Years ago, we launched a campus in Uganda.
It was bold. And for a while, beautiful.
Born out of a dream to bring Christ, hope, and empowerment to a place that deserved far more than the world was giving it. We had a group of people that wanted to “multiply” West on the other side of the world. We wanted to walk alongside people. To build something that mattered. Something rooted in love, not charity. Dignity, not dependence.
And it was beautiful. For a time.
Yet – over time, something shifted.
The mission — the whole reason we started — got fuzzy. Lines blurred. Power dynamics crept in. And what was supposed to be a partnership started to feel… transactional. Self-serving. Like the spotlight slowly moved from “How can we serve?” to “What can we gain?”
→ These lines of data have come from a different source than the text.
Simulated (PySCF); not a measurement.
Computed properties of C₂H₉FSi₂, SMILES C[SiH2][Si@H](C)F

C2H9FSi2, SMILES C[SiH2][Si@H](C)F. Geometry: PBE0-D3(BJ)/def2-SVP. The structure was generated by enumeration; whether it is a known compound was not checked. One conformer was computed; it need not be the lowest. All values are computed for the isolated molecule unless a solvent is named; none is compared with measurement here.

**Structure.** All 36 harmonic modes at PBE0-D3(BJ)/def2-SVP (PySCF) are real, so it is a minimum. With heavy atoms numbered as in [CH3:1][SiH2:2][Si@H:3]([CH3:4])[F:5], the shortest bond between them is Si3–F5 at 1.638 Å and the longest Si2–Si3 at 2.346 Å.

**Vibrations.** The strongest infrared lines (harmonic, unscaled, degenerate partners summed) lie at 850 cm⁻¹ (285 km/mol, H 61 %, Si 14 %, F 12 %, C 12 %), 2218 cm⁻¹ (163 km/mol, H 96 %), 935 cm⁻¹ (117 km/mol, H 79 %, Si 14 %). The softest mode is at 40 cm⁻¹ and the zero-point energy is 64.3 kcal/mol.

More than once, despite my coaching, and finally warnings, it became, “What more are you going to give me?”
Even today, it’s hard to admit that. It’s hard to look at something that started with so much hope and say, “This didn’t turn out the way we prayed it would.”
I also prayed it would be a “good” goodbye. That they’d understand. They’d go their way and we’d go ours.
When that didn’t happen, I at least hoped over time, it would fade.
I’ve been wrong on all counts.
Just last week, I received a “demand” for a job recommendation.
I’ve finally simply stopped replying to ANY communication because it never goes well. This email was no exception. There’s no way I’d recommend that person for a job.
And apparently, that made them VERY angry.
So much so that they wrote AGAIN, telling me how I made them lose the job.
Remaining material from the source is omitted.